And a tribunal is severely limited as to what reasons it can allow an opponent to use to object to a wind farm. None of that “scenic beauty” stuff for our ministry, even though this particular tribunal granted that the Superior landscape is “iconic.”

But the tribunal narrowed things even more by chopping references to property devaluation, economic impact on the tourism industry and a “prejudiced and unilateral consultation process” from the appeal.

That left Fata et al trying to prove turbines cause indisputably serious harm to human health, something many others have tried and failed, or latching on to an animal species that would be seriously and irreversibly harmed, in this case some little brown bats.

Evidence at the hearing suggested while turbines would doom a whole bunch of little brown bats, there are plenty more little brown bats where those came from.

And the tribunal rejected arguments by people such as adventurer Joanie McGuffin that the visual and social impacts of wind turbines on a natural landscape so striking as to have been featured by the historic Group of Seven artists could result in human health consequences.

So I’d say that leaves folks in Niagara with not too many weapons in their arsenal if some incentive-hungry developer proposed a wind farm.

Scenic beauty? Forget it. Historical significance? Nope. Tourist industry? Not likely.

About all that could stop a wind farm on NOTL’s Queen Street or along the escarpment is the fact that those places lie in the Greater Toronto Area’s back yard, much beloved of Kathleen Wynne’s Liberal government.

Yep. That should do it.

Source:  Bow Lake makes wind farm fight tough: MILLS | By Tom Mills, Sault Star | Saturday, August 23, 2014 | www.saultstar.com

This article is the work of the source indicated. Any opinions expressed in it are not necessarily those of National Wind Watch.
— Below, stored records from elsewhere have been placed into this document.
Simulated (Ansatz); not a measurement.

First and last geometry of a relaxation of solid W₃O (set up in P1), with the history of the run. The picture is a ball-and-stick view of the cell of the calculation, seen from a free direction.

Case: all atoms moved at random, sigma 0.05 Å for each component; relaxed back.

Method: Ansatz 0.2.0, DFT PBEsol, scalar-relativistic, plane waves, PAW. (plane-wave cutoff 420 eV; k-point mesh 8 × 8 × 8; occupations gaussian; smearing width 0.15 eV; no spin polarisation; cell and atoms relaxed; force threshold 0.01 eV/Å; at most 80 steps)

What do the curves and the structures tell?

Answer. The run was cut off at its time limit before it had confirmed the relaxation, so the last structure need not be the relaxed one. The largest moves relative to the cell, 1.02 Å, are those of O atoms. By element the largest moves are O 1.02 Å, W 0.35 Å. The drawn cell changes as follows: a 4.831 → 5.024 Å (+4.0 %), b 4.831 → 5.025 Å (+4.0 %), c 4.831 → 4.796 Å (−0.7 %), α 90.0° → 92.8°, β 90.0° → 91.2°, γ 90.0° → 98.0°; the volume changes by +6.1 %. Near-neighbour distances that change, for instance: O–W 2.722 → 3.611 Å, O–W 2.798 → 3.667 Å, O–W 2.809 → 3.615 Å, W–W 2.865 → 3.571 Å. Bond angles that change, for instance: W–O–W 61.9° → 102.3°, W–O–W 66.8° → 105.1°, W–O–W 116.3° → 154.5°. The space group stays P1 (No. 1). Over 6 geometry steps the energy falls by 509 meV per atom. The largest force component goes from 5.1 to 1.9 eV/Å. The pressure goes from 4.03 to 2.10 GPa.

The copyright of this article resides with the author or publisher indicated. As part of its noncommercial educational effort to present the environmental, social, scientific, and economic issues of large-scale wind power development to a global audience seeking such information, National Wind Watch endeavors to observe “fair use” as provided for in section 107 of U.S. Copyright Law and similar “fair dealing” provisions of the copyright laws of other nations. Send requests to excerpt, general inquiries, and comments via e-mail.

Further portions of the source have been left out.